Whenever $(x,A)$ is parametrization of $U=x(A)\subset S$ and $p\in U$, define $\eta(p)=\frac{x_u\times x_v}{|x_u\times x_v|}(x(p))$, where $u,v$ are the coordinates in $A\subset \mathbb{R}^2$. This is well defined at $p$ because since $x$ is a parametrization, its differential is one-one and hence $x_u\times x_v\neq 0$. Clearly it is unit and normal to $T_pS=span\{x_u, x_v\}$. It's also smooth on $U$ by definition. So, you are only left with proving that it doesn't depend on the parametrization used around $p$.
For this, observe that if $(y,B)$ is any other parametrizations of $S$ with $p\in x(A)\cap y(B)$ and $\eta^{'}(p)=\frac{y_u\times y_v}{|y_u\times y_v|}(y(p))$, since $\eta(p), \eta^{'}(p)$ are both orthogonal to $T_pS$ and unit, it can only happen $\eta(p)=\pm \eta^{'}(p)$. The plus sign is going to happen precisely because $(y_u\times y_v)(y(p))=x_u\times x_v (x(p))\cdot \det(y^{-1}\circ x)|_{x^{-1}(p)}$, and this $\det$ is positive by the choice of your parametrizations, or charts.

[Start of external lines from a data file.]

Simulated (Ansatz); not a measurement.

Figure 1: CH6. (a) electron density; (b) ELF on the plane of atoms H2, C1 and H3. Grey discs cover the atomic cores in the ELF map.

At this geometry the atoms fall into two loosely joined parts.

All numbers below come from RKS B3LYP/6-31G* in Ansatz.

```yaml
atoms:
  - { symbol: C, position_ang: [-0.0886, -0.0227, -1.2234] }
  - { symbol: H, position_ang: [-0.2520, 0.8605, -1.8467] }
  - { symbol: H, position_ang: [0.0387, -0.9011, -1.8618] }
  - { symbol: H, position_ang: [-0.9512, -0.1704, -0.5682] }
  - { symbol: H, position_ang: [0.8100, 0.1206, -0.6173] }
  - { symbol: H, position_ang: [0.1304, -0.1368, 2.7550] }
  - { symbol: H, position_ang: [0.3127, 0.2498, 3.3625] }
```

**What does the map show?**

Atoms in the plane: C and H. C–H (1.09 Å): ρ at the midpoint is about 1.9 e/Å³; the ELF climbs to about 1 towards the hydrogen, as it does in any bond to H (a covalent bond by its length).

$\textbf{Added}$: this last step you can prove it by observing that the $dx_{x^{-1}(p)}, dy_{y^{-1}(p)}: \mathbb{R}^2\rightarrow T_pS\subset \mathbb{R}^3$ are isomorphisms, the cross product in $\mathbb{R}^3$ is bilinear and antisymmetric, and that the only (up to scalars) bilinear and antisymmetric map in $\mathbb{R}^2$ is $\det$. It takes some details, but that's an idea to prove it. Another is just brute force calculation.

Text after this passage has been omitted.